As young girls, we likely internalized a restrictive, moral approach to food--purported by authority figures, mothers, aunts, and grandmothers. Now, surrounded by fitness influencers, stealth-Ozempic-users-that-claim-natural-weight-loss, and celebrities reconstructing their body compositions, we feel the resounding effects of diet culture more deeply than ever. Weight Watchers, Keto, intermittent fasting, water fasts, carnivore diets...we’ve heard it all. We’re versed in which foods are “good,” like salads and vegetables, and we surely know which foods are “bad,” like chocolate and donuts. Instead of assigning morality to certain foods, though, what if we eat what we want in moderation AKA balanced? Sounds like a completely radical or alient concept, we know. I want to discuss the process of unlearning diet culture and rather embracing intuitive eating.
CW: Food intake, fasting, unlearning problematic diet culture, eating compulsions
Luckily, intuitive eating is pretty self-explanatory: eat what you’re craving. Eat when you’re hungry; stop eating when you’re sated. If you’re hankering for chocolate, eat chocolate. If you’re only hungry for lunchtime, only eat then. It sounds pretty simple, right? Right. The issue is cultural and societal expectations--that we’ve internalized and likely partaken in--that we need to actively unlearn. To embrace intuitive eating, you first want to identify and make explicit your relationship with food.
Start by asking yourself a series of questions that interrogate your deep-seated expectations, biases, and beliefs.
For example:
Do you deem certain foods as good and others are bad? If so, what makes a food good or bad?
Where do you think you might have learned this from (and why is that important)?

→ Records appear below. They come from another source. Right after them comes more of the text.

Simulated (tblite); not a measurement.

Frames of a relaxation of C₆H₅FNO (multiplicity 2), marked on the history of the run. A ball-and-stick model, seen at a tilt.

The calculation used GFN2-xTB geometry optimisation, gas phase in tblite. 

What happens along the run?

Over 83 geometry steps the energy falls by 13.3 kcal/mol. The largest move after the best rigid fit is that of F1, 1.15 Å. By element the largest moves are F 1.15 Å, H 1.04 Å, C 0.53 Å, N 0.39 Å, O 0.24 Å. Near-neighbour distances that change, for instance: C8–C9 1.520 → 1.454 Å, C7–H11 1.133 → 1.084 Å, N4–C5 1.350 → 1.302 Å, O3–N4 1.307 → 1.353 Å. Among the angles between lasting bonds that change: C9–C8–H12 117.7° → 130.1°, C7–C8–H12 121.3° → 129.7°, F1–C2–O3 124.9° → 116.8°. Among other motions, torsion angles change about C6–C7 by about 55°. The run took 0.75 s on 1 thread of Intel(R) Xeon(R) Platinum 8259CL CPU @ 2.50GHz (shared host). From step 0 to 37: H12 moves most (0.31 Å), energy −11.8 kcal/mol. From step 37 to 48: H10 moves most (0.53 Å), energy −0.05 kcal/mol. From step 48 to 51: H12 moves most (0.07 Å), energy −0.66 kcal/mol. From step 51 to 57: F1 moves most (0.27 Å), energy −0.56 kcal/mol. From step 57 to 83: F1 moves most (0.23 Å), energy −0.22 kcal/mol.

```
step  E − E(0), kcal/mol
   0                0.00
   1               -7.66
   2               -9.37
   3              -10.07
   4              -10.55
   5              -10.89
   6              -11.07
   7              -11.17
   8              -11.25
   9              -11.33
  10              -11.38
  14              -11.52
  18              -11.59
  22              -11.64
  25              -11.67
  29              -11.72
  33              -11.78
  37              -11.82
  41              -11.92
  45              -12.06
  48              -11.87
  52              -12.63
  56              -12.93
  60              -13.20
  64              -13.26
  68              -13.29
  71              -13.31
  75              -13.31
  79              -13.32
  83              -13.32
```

Do you view food as fuel or a mere necessity to survive?
Do you eat foods that taste good to you or will you bear something which your taste buds aren't a fan of because "it's healthy"?
Does it exist as an oppositional force for you?
Does eating make you excited? Anxious?
Importantly, these questions aren’t exhaustive: your relationship with eating, and diet culture more generally, is context-dependent and experiential. Intuitive eating requires that initial “thought audit,” just to orient you to your behaviors and beliefs.
To start, it’s an un-learning process: un-learning your negative associations with certain foods, un-learning restrictive eating habits, un-learning ignoring your body’s natural cues. After conducting your thought audit, you want the process to manifest in your body: really sit in your abdomen, your chest, your head. What does it really feel like when you’re hungry versus when you’re satisfied? Do you realize that you actively repress hunger signals? Alternatively, if you’re wanting a certain food, but you ignore that “craving,” how can you overcome that (again, everything leads back to that initial audit)? Although it seems natural that we pay attention to and indulge our hunger, desires, and cravings, we usually don’t. This could be for a variety of reasons, with problematic diet culture being front and center.
Sarah's entire career path is focused on helping people connect with their unbridled, free-of-guilt body cues. If you are struggling with it, don't be discouraged: you've been told, either implicitly or explicitly, that your body doesn't know what it needs. Following an influencer and/or dietician as you embark on your un-learning process might help you get in touch with and understand your body's hunger cues more fully.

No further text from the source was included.